Friday, December 15, 2017

Top 20 Books of 2017: #5-1


#20-16 | #15-11 | #10-6 | #5-1

Please Travis Jonker's blog to read our blurbs. 


Clayton Byrd Goes Underground by Rita Williams-Garcia 


A phenomenal book trailer! 


All's Faire in Middle School by Victoria Jamieson 


Share All's Faire in Middle School's book trailer with your students. 


Graphic Novel Tips from Victoria Jamieson. 


wishtree by Katherine Applegate


Katherine Applegate finished my sentences on September 5. 

wishtree's book trailer makes me sniffle every time I see it. (Very happy tears.) 

Red thinks that humans are awfully tough to figure out. 

I can’t disagree.



Charles Santoso’s illustrations are simply perfect. There’s a spread with all of the animal characters—baby skunks and curious kittens and tiny opossums and more—that readers are going to adore. 

wishtree is for newcomers and welcomers. Which means, I like to think, most of us. Maybe even, someday, all of us.

School libraries are non-negotiable. Kinda like air and water and fish sticks in the cafeteria.


Mr. Schu, you should have asked me if trees can talk. But I suspect you didn’t because you already know the answer: Of course they can.

That is, if you know how to listen. 



Look for wishtree on September 26. 


Wolf in the Snow by Matthew Cordell


Matthew Cordell finished my sentences on November 30, 2016. 

The book trailer for Wolf in the Snow gets to, I think, much of what the heart of the book is about for me. What do we do when confronted with a difficult choice? When there is fear and suffering, do we think of ourselves, acting in our own best interests? Or do we go beyond that and think of those around us? And who are the ones around us? Are they good? Bad? Are we good? Bad? As we are confronted with so many stereotypes and prejudices—about ourselves and others—we should all always be challenging ourselves with these questions and answers. Now more than ever. Adults and children alike.

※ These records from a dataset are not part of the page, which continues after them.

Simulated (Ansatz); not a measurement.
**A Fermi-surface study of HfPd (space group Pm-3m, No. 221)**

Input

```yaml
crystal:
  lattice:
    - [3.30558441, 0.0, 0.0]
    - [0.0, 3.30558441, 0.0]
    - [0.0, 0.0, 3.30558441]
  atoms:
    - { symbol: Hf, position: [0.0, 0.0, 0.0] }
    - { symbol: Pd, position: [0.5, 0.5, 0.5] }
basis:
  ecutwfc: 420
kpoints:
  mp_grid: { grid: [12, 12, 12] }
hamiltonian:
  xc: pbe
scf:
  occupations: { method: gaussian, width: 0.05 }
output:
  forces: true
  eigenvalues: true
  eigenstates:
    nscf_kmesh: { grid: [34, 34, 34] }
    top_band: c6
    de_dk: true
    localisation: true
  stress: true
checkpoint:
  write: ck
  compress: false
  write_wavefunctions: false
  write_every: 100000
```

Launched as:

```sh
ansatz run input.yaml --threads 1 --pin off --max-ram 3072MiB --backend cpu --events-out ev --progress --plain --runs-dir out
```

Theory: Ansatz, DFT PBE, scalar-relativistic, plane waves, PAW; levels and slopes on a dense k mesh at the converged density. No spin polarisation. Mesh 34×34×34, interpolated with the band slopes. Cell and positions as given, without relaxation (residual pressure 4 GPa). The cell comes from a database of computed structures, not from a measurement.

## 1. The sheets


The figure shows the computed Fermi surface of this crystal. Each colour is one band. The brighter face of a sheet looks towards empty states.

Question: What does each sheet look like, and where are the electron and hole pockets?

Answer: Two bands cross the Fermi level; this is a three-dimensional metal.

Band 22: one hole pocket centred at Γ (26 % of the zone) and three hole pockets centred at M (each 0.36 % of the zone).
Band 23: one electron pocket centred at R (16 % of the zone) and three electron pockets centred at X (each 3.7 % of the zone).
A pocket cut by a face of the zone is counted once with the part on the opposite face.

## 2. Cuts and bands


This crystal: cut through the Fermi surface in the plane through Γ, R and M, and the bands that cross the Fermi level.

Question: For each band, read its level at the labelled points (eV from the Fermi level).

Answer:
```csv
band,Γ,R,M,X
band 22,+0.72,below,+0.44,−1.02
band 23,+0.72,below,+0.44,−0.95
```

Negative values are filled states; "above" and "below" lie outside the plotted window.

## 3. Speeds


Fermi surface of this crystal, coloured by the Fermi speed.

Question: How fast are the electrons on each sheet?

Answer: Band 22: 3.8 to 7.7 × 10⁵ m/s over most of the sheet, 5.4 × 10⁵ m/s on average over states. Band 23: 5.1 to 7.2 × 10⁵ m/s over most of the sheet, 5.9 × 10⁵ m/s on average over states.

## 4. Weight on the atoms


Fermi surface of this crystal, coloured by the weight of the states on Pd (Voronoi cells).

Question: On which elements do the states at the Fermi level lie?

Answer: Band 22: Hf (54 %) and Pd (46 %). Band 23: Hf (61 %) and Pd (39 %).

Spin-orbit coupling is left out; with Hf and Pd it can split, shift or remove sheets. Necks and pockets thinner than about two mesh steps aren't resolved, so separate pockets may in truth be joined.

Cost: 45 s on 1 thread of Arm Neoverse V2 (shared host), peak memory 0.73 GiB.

Wolf in the Snow’s cover shows the book’s two heroes. A girl and a wolf pup. The girl in this story is a very brave soul. The pup is brave to trust her. What happens when the girl reunites the pup with its pack takes incredible courage. And what happens after that takes incredible trust on behalf of everyone. To me, a wolf is a powerfully brave and loving creature. Loyal to family. And fiercely protective. I kept asking myself… is the “wolf” in this book just the wolf? Or is it the girl too?

Illustration Credit: Matthew Cordell
I created the illustrations in my favorite blend of pen and ink drawing with watercolor painting. But the art in this book is slightly different from some of my others. The girl and surrounding nature are drawn very loosely and minimally—as I tend to do. But the wolves are drawn more realistically and more detailed than I typically draw. For one, to suggest the distinct difference between wolf and human. How we might think and react and how they might. I hope the art will also put the reader in a very real place as they see the wolves drawn in this way. It takes a lot of courage for the girl to do what she does in the book—to bring a lost wolf pup back to its pack. Before she, also lost, finds her own way home. It was essential to depict the wolves more realistically to draw out these feelings of fear and, ultimately, reassurance that play out in the book.

Illustration Credit: Matthew Cordell 
I hope Wolf in the Snow leads children and adults to want to learn more about wolves. I knew next to nothing about wolves when I first embarked upon the journey of making this book. As I tried (and failed many times) to find the story in this book, I found another entirely true story about wolves. They have been demonized throughout literature. (Three Little Pigs, Little Red Riding Hood, etc.) Which has led to the unfair treatment and relentless killing of these noble creatures. In fact, they are highly complex, intelligent animals. They want much of the same things that we want. Safety. Family. Companionship. Joy. Life. They are wild animals, but they are not bloodthirsty and vicious. They hunt animals—not humans—purely for survival. And wolves have come to fear humans, just as we have come to fear them.

Illustration Credit: Matthew Cordell 
Wordless picture books are deceptively difficult. They are difficult to make and they are difficult to read. Because there are no words, the visual language needs to be clearer than ever. Because there are no words, they can be read in a multitude of ways. This can be a wonderful thing. Or—if confusing—this could be the worst thing. When a wordless picture book works, it is brilliant. I won’t try and shoot for brilliance, but I’ll just hope that my book works.

Mr. Schu, you should have asked me
about the music in this book trailer. It’s a song by one of my all-time favorite bands, Archers of Loaf! They’ve been in heavy listening rotation for me starting in my college years and up to now. These guys were incredibly gracious to allow me to use this beautiful little waltz for this book trailer. (They are normally a rock band, but this song closes out their 1996 album, All the Nations Airports.) I think it fits the book so perfectly.